Reputation: 598
I have written a simple benchmark that shows that using the GridSearchCV fit function in scikit-learn with the base classifier as LogisticRegression and only one set of possible hyperparameters takes at least 8 times and up to 19 times longer than just using the fit function of the base classifier. Any idea why this big difference is happening? Here's the code:
import numpy as np
from sklearn.datasets import load_iris
from sklearn.linear_model import LogisticRegression
from sklearn.model_selection import RandomizedSearchCV, GridSearchCV
iris = load_iris()
logistic = LogisticRegression(solver='saga', tol=1e-2, max_iter=200,
random_state=0, n_jobs=36)
distributions = dict(C=[1], penalty=['l1'])
ls = [next(ShuffleSplit(n_splits=1, test_size=.25, random_state=0).split(iris.data))]
train_X = iris.data[ls[0][0]]
train_Y = iris.target[ls[0][0]]
n = 20
tot_t = 0
for _ in range(n):
t0 = time.time()
clf = GridSearchCV(logistic, distributions, n_jobs=36, cv=ls)

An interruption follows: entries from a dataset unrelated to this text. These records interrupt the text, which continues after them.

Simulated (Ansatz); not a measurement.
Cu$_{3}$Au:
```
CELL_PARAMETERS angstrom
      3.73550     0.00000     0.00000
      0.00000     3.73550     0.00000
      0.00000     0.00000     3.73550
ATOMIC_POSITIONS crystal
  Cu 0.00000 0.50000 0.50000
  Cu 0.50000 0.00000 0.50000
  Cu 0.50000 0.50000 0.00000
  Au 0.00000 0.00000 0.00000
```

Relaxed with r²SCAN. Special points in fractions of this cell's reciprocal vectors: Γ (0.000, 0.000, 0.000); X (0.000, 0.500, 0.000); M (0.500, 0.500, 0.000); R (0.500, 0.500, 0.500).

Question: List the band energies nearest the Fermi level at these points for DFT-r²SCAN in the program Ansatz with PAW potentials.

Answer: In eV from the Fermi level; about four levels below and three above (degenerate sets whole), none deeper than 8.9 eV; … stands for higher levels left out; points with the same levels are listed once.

search = clf.fit(iris.data, iris.target)
tot_t += time.time() - t0
print(f"avg = {tot_t / n}")
tot_t = 0
for _ in range(n):
t0 = time.time()
clf = logistic
search = clf.fit(train_X, train_Y)
tot_t += time.time() - t0
print(f"avg = {tot_t / n}")
The results for clf = logistic, and clf = GSCV are 0.324 and 0.017, respectively (19 times slower). Note that for GSCV, there's only one set of hyperparams possible (C=1, penalty='l1'), so basically, GSCV has to fit only one clf and not multiple, and there's no CV (only one set of splits is given to it), yet it's taking much more time!
If I make iris.data and itis.target 100 times larger:
iris.data = np.repeat(iris.data, 100, axis=0)
iris.target = np.repeat(iris.target, 100, axis=0)
I get these results: 0.528 and 0.064 (8 times slower). With 1000 times larger iris.data and iris.target: 2.70 and 0.34 (8 times slower).
I tested with the normal iris.data and iris.target with RandomizedCV:
clf = RandomizedSearchCV(logistic, distributions, random_state=2, n_jobs=36, cv=ls)
and got these results: 0.337 and 0.013 (26 times slower).
Upvotes: 1
Views: 504
Reputation: 46888
I see that you are calling 36 threads for the logistic regression part, and then on top of this, trying to parallelize this in GridSearchCV with n_jobs=36
. This is parallelizing twice and might slow down your processes.
For logistic regression, parallel only works if you have multi class, as from the documentation:
n_jobs int, default=None
Number of CPU cores used when parallelizing over classes if multi_class=’ovr’”.
If you have 2 or 3 classes, like in iris, it doesn't quite matter, so you can do:
logistic = LogisticRegression(solver='saga', tol=1e-2, max_iter=200,random_state=0, n_jobs=None)
GridSearchCV does more than fitting the model, it calculates the score of the model, and also summarizes it across. So you need to set refit = False
to ensure it doesn't refit the best model on the full dataset. Also in this example, setting cv=None ensures it doesn't run parallel processes. We can also include a test dataset so that we perform the scoring as well:
test_X = iris.data[ls[0][1]]
test_Y = iris.target[ls[0][1]]
For example if I do :
n = 20
tot_t = 0
for _ in range(n):
t0 = time.time()
clf = GridSearchCV(logistic, distributions, n_jobs=None, cv=ls, refit = False)
search = clf.fit(iris.data, iris.target)
tot_t += time.time() - t0
print(f"avg = {tot_t / n}")
tot_t = 0
for _ in range(n):
t0 = time.time()
clf = logistic
search = clf.fit(train_X, train_Y)
score_test = clf.score(test_X,test_Y)
tot_t += time.time() - t0
print(f"avg = {tot_t / n}")
I get:
avg = 0.0036052584648132322
avg = 0.0019430875778198241
So the difference is not so huge, once you account for the other calculations made by GridSearchCV.
In your case, I believe your GridSearchCV
is caused by calling n_job = 36 in both logisticRegression
and GridSearchCV
. Most likely you only want to call it once with GridSearchCV
, in the case of testing many hyperparameters.
Upvotes: 1